EV charging station

There is a lot of press surrounding EVs lately, with the recent (and award-winning) release of the Chevy Bolt to the upcoming release of the hotly anticipated Tesla Model 3 it's easy to see the excitement around this newly formed industry.

However much excitement and intrigue, a significant portion of the population are simply waiting to see what happens. Not because they aren't interested in electric vehicles as Tesla has done a fantastic job of overcoming market fears, but because of a far more basic problem, charging. Specifically, the question of how we plan to charge millions of electric vehicles. As a society, we have become so accustomed to gas stations we have a hard time imagining the world without them, and so millions of people are waiting for an EV that can charge in 4-5 minutes and has hundreds of miles of range.

The bad news is that day is likely decades away if not more, the good news is it doesn't really matter, the charging stations we need already exist.

Your Car Spends The Majority of Its Life Parked

Cars Parked at General Motors

Even though we think we use our cars nearly all the time the data actually shows the complete opposite. In fact, the average automobile will spend 95% of its entire life parked. While there are several interesting things that could be done with autonomous vehicles, like putting your car to work for you that most likely won't happen until the 2030s. In today's world while you work, sleep, spend time with family, go to the ball game, etc. your car just sits there. In fact, it sits the most when you're at home, typically 12-15 hours each night.

Now imagine for a second that while you slept someone was able to fill your car up for the next day, so when you start your car up in the morning the tank is always full. While it's a crazy thought for a gasoline vehicle it's completely do-able with electric cars. You simply plug in overnight and have a completely full charge for the next day. In this scenario you don't need a fill up in 4-5 minutes, you probably don't even need a fill up in 4-5 hours. Level 2 chargers can fully charge a 300 mile Tesla in 8-12 hours (and odds are good you don't drive anywhere near 300 miles in a single day). The point is that with today's Level 2 chargers you can easily plug-in at the end of your day and wake up with a completely full charge no matter the distance you drove the day before.

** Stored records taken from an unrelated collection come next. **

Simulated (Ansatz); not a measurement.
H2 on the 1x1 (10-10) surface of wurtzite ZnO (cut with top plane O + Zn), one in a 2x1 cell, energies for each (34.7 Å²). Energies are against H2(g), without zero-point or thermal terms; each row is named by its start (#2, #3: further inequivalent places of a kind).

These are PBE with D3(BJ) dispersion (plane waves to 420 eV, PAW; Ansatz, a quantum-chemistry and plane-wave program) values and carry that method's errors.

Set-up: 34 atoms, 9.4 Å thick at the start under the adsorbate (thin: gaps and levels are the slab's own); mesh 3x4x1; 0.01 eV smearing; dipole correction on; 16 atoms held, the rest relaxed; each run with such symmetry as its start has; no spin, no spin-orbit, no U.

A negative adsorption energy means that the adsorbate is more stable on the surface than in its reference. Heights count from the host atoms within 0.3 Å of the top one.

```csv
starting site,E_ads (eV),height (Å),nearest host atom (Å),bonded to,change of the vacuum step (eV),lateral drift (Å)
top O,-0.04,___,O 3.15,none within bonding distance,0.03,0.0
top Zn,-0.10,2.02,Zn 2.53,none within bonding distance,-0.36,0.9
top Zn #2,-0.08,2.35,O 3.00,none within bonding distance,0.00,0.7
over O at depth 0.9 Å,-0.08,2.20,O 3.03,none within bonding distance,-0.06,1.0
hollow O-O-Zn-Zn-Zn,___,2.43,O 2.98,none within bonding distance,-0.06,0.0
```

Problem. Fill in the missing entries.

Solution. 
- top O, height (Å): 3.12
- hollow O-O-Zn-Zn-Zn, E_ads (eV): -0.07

You Don't Actually Drive As Far As You Think You Do

Average American Daily Drives

For some reason, we tend to greatly overestimate the distance that we drive. Perhaps it's the time we spend in traffic or that we, in general, can't perceive distance all that well, but once again the proof is in the data. As it turns out the Average American drives ~40 miles in a single day, that's it. Even older, lower range EVs can handle the great majority of your daily driving let alone the 300 miles the new Tesla P100D gives you. Simply put, for your daily driving needs, EVs do just fine.

It doesn't stop there either, as EV technology advances the low range vehicles are starting to rapidly disappear.
The original Nissan Leaf (released in 2011) only had about 74 miles of range, now its latest iteration gets more than 100 miles and it's expected the 2018 version will get 200+ mile range. The same goes for nearly all existing EV models and nearly every automotive manufacturer is preparing to release a brand new EV with 300+ miles of range over the next two years, so the days of range anxiety are over.

Tesla Brought Back The Road Trip

Tesla Supercharger

While EVs can cover nearly all driving needs, they do suffer during long-haul road trips and while 300 miles is quite a long way (just check out our infographic) it still doesn't cover a multi-state road trip and Level 2 chargers are not ideal in these scenarios. That's where Tesla and the Supercharger network come in.

Giving vehicles a full charge in 30-45 minutes and with plans to up that speed in the near future, the Supercharger network has all but eliminated the issues surrounding long-haul journies. While currently these stations only cover Tesla drivers (although it could change in the future), many other companies are looking to fill the void and that doesn't even include the $2 Billion that Volkswagen is investing in building out a nationwide charging network. In other words, very soon everyone will be able to enjoy EVs as much as Tesla owners do.